It’s vital that we don’t break existing users of subunit.run or testrepository when we bring this in – folk don’t react well to having their environment broken. Breaks could occur several different ways – but lets assume that an unmodified .testr.conf will not result in the server code being activated. (It would be nice in theory to Just Work and make things better, but there are lots of ways it could fail, starting with the fact that we have no negotiation step with the things we’re running, and anything else (e.g. exported environment variables) stands a high chance of being eaten by intermediaries like ssh, tox and so on).

So, assuming a new .testr.conf:

1. A newer subunit.run running with an old testrepository might drop into server mode and then not actually run any tests.
2. A newer testrepository with an older subunit.run might not go into server mode but not error cleanly.

Testr’s run command has two key interfaces with test backends. Firstly the list interface, where it queries for tests. This is only done when testr needs to know what tests exist (e.g. for offline scheduling). Secondly, the run interface where tests are executed.

In the server based world. testr will have one invoke-a-process interface, and that will offer the two existing interfaces over the basic RPC layer.

To avoid failure 1, we need to ensure we never ask for subunit.run to go into server mode except when testrepository itself can handle it. That implies that we must not insert whatever change we are making into the run_command in .testr.conf, and instead either use a variable substition, or a whole new command key to configure it. I’m in favour of a new command key, because it places less constraints on implementors of other languages.

To avoid failure 2, we need to be able to rigorously determine if a process has gone into server mode. E.g. the server has to send a handshake command of some sort.

Lets talk about failure modes that can occur once we have .testr.conf configured and new subunit.run and testrepository code.

3. We might have version skew between releases of subunit.run and testrepository on future updates to the RPC server.
4. We might have a broken testr -> server channel
5. We might have a broken server -> testr channel
6. The server might go off into a busy loop or something

For 3, we should version the RPC protocol carefully so that any semantic differences can be detected. Obviously there is a tonne of prior art and everyone is going to scream ‘use grpc’ (or fav RPC of choice). Thats a very sensible thing to do, and subunit can actually sit on top of pretty arbitrary transports as long as they can handle bytestrings and timestamps. That said, my focus in this iteration is to enable the server, porting subunit’s transport to something else won’t save time there (because the RPC angle is going to be a tiny fraction of the development time). I think a simple (new, old) version scheme will do fine (think autotools library soname calculations). If testr offered (5, 1) it means it can speak all versions between 1 and 5, and subunit.run as long as it speaks one of them, should pick that and use it. If we find the need to drop compatibility entirely with a version at some point, we raise the old to a version up from that and move on.

We can deal with 4 by pre-emptively sending a message from testr to the server – a hello message with the supported versions. Likewise, 5 can be dealt with by not considering the server ‘ok’ until we get its initial hello message with a chosen version.
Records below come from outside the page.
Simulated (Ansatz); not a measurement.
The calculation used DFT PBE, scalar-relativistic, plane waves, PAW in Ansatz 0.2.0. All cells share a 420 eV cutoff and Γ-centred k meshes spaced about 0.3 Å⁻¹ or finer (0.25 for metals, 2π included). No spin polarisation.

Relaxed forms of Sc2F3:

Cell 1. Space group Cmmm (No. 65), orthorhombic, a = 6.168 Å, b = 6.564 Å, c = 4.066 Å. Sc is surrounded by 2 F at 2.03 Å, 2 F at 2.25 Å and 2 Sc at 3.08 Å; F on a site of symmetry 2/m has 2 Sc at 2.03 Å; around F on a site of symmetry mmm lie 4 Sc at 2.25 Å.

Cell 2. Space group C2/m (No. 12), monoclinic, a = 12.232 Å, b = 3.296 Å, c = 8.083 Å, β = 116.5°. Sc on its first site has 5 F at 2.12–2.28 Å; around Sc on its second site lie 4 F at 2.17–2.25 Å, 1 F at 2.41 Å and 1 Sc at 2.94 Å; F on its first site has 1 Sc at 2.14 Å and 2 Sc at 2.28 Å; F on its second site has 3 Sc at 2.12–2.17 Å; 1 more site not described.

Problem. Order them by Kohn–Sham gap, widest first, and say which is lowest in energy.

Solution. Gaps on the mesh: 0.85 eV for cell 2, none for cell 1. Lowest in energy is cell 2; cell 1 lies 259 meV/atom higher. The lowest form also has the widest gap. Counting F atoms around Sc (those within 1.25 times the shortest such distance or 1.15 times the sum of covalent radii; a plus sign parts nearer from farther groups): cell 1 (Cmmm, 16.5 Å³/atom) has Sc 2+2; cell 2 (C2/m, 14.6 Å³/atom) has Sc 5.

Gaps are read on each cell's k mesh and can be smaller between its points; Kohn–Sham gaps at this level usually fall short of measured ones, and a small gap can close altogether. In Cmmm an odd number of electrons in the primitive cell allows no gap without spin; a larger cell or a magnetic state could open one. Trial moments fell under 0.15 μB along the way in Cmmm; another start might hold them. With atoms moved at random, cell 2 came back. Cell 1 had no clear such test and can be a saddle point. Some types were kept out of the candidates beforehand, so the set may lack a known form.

If the server goes into a busy loop – I think we can largely ignore this for now, as its no different than today. (which is, the user notices, gets annoyed, and hits ctrl-C, or their CI job times out. Being able to discriminate between ‘the server is stuck’ and ‘a test is stuck’ would be good – and remembering that in a routed world we don’t know necessarily know the end point for any server…. it might just be routing.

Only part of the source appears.